News Releases from Headquarters›Air and Radiation (OAR)
Reducing Regulatory Burdens: EPA’s Proposal Levels the Playing Field for Sources That Reduce Hazardous Air Emissions
WASHINGTON (June 25, 2019) - Today, the U.S. Environmental Protection Agency (EPA) proposed a rule to implement the clear language of the Clean Air Act that allows a “major source” of hazardous air pollutants (HAP) to reclassify as an “area source” after acting to limit emissions to below the levels that define major sources. This proposal would relieve reclassified facilities from regulatory requirements intended for much larger emitters and encourage other sources to pursue innovations in pollution reduction technologies, engineering, and work practices.
“‘Once in, always in’ policies discourage facilities from deploying the latest pollution control technologies or modernizing in ways that increase efficiency and reduce emissions,” said EPA Administrator Andrew Wheeler. “Today’s proposal would remove a major regulatory burden and incentivize investments in technologies that improve air quality and public health.”
“This action is based on a clear reading of the statute that is in line with EPA’s guidance for other provisions of the Clean Air Act,” said Bill Wehrum, assistant administrator of EPA’s Office of Air and Radiation. “It will reduce regulatory burden for industries and the states while continuing to ensure stringent and effective controls on hazardous air pollutants.”
Today’s action would implement EPA’s reading of the Clean Air Act described in a January 2018 guidance memo withdrawing the “once in, always in” policy. Established in 1995, the “once in, always in” policy determined that any facility subject to major source standards would always remain subject to those standards—even if production processes changed or controls were implemented that eliminated or permanently reduced that facility’s potential to emit hazardous air pollutants. States, state organizations, and industries frequently noted that the “once in, always in” policy discouraged voluntary pollution abatement and prevention efforts and technological innovations that would reduce hazardous air pollution emissions. EPA’s January 2018 memo found EPA had no authority under the Clean Air Act to limit when a facility may be determined to be an area source and that facilities may be reclassified as area sources once their potential to emit hazardous air pollutants falls below the levels that define major sources.
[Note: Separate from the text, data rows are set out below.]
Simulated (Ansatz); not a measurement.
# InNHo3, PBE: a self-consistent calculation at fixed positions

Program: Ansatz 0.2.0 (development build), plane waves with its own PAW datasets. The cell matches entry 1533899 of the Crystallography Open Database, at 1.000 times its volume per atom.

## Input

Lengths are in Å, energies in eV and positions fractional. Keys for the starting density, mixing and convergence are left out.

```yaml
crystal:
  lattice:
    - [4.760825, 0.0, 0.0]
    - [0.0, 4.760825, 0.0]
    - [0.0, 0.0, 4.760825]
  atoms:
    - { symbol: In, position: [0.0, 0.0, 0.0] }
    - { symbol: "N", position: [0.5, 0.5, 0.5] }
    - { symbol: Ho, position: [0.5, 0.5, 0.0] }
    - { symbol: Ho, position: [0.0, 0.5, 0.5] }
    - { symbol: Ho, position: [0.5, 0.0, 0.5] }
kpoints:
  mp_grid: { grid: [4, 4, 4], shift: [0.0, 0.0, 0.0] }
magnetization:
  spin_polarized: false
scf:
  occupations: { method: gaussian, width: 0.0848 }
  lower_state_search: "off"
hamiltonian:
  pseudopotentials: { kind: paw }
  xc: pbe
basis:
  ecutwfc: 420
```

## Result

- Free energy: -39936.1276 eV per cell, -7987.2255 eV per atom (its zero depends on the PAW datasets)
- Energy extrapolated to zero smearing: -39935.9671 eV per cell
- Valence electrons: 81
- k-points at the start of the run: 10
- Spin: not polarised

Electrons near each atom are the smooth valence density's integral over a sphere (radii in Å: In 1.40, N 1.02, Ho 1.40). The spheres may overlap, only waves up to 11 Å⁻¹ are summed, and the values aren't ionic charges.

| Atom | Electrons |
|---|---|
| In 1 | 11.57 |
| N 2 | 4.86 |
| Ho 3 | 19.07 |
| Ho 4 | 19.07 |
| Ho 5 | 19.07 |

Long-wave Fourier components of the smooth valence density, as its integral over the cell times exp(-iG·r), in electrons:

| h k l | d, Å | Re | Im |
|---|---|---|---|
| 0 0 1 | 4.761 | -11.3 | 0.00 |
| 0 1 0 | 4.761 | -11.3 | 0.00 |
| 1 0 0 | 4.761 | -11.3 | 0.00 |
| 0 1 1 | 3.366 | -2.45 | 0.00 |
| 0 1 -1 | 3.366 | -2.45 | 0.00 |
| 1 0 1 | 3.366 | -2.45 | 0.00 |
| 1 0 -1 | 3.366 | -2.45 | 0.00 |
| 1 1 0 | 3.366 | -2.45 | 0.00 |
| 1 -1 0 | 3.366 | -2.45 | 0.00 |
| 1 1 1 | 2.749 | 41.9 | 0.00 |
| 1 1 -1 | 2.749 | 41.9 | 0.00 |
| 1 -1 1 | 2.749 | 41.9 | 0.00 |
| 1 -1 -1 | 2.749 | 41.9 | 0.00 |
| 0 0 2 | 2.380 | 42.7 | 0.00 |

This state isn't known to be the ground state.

EPA estimates that this proposal would result in cost savings when compared to the agency’s previous “once in, always in” policy. Of the estimated 7,920 sources subject to national emissions standards as a major source, EPA estimates nearly half could become area sources, saving $168.9 million in the first year and $163 million to $183 million annually (in 2014 dollars) in the following years.
EPA requests comment on all aspects of this proposal, including:
EPA’s position that the proposed approach is the proper reading of Clean Air Act section 112(a) and is consistent with the act’s clear language and structure.
Requirements for establishing effective HAP emissions limits.
Allowing limitations issued by the state/local/tribal air pollution control agencies to be recognized as effective provided they are legally and practically enforceable.
Safeguards that may be appropriate to protect against emissions increases.
EPA will accept comment on the proposal for 60 days after publication in the Federal Register.